I see many articles regarding brute attacks, number of connections per N seconds, but in my case is different, i have a proxy server and i just want to limit connections from anywhere to 1 at the time... again, not from the same IP, but from anywhere... i tried using ufw limit but that is for connections coming from the same IP Address, i just want that, if somebody is currently connected to port 3128 then nobody else can connect until the current connection is finished.

  • In general I'd think that this is a very bad idea to limit the proxy in this way. You could try to limit this in the software itself, but I'd rather say: please don't do such things. – ppuschmann Nov 5 at 20:07

UFW is using iptables as backend. UFW's limit rule is based on iptables' recent match which is not intended for OP's use case. The relevant feature would instead be the connlimit match (and for nftables the ct count expression).


Allows you to restrict the number of parallel connections to a server per client IP address (or client address block).

Alas, this feature is not made available directly by UFW which is called the Uncomplicated Firewall for a reason. Instead, to provide missing functionalities, UFW offers to load any custom iptables rules from files (as long as it's not in user.rules/user6.rules). So this answer will actually be an iptables answer hidden inside an UFW answer.
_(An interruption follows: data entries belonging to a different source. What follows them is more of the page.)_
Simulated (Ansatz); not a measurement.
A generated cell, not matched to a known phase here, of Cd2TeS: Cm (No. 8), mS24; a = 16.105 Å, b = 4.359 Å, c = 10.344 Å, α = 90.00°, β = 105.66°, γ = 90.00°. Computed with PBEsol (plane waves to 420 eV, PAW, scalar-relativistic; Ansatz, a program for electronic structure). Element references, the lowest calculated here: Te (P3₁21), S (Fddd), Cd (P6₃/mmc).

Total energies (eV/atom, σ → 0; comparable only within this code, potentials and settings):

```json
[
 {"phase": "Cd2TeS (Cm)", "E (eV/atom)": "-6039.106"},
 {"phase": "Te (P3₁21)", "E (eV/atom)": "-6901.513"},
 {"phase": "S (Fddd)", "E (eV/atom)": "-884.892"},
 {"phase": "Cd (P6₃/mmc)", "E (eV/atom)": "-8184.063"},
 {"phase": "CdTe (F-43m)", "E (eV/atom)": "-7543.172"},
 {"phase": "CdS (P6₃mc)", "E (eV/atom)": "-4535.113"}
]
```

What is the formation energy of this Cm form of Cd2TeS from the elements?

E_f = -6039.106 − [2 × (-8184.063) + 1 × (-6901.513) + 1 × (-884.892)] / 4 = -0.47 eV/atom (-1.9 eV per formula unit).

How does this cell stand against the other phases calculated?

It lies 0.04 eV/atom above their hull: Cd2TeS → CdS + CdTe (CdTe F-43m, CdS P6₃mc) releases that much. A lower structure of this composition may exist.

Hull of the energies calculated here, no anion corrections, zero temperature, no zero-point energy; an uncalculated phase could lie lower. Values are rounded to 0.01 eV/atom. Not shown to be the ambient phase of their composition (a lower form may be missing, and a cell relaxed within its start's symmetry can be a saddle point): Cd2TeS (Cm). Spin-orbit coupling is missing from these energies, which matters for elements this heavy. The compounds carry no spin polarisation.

The standalone iptables rule to limit the concurrent number of connections on tcp port 3128 to one could be written like this:

iptables -A INPUT -p tcp --dport 3128 -m conntrack --ctstate NEW -m connlimit --connlimit-upto 1 --connlimit-mask 0 --connlimit-saddr -j ACCEPT

-m conntrack --ctstate NEW verifies only new connections, --connlimit-mask 0 --connlimit-saddr will match any source address, and --connlimit-upto 1 will allow only one conntrack entry matching the conditions for the result to be true.

This rule should be put, in iptables-save format (just meaning there's no leading iptables command), in the dedicated custom chain called ufw-after-input defined in the /etc/ufw/after.rules. So it will use -A ufw-after-input instead of -A INPUT.

The end of /etc/ufw/after.rules should now read like this (at least for UFW 0.36):

# don't log noisy broadcast
-A ufw-after-input -m addrtype --dst-type BROADCAST -j ufw-skip-to-policy-input

# allow only one established connection to port 3128
-A ufw-after-input -p tcp --dport 3128 -m conntrack --ctstate NEW -m connlimit --connlimit-upto 1 --connlimit-mask 0 --connlimit-saddr -j ACCEPT

# don't delete the 'COMMIT' line or these rules won't be processed

and the firewall rules reloaded:

ufw reload


  • Local connections won't be affected, and the rule can't be made to work correctly with local connections for multiple reasons. Verifying this rule must be done from remote.

  • IPv6: One can insert the same entry (starting this time with -A ufw6-after-input) in the same way in /etc/ufw/after6.rules. Note that iptables and ip6tables won't coalesce the two counts together: this will then allow one IPv4 connection plus one IPv6 connection.

  • While examples often use --syn, using -m conntrack --ctstate NEW allows to replace the TCP protocol with UDP just by using -p udp instead of -p tcp, should the need arise.

  • Abnormal disconnections from the single allowed client (eg: loss of connectivity) might result in the socket being in FIN_WAIT states and would incur delays before being usable again. Also a browser using a proxy is likely to attempt multiple simultaneous connections through it. Allowing only one connection might disrupt the browser's behaviour with the default deny/DROP rule. Allowing more than one simultaneous connection, using an inverted iptables rule ending with -j REJECT or a ufw default reject incoming policy should be considered.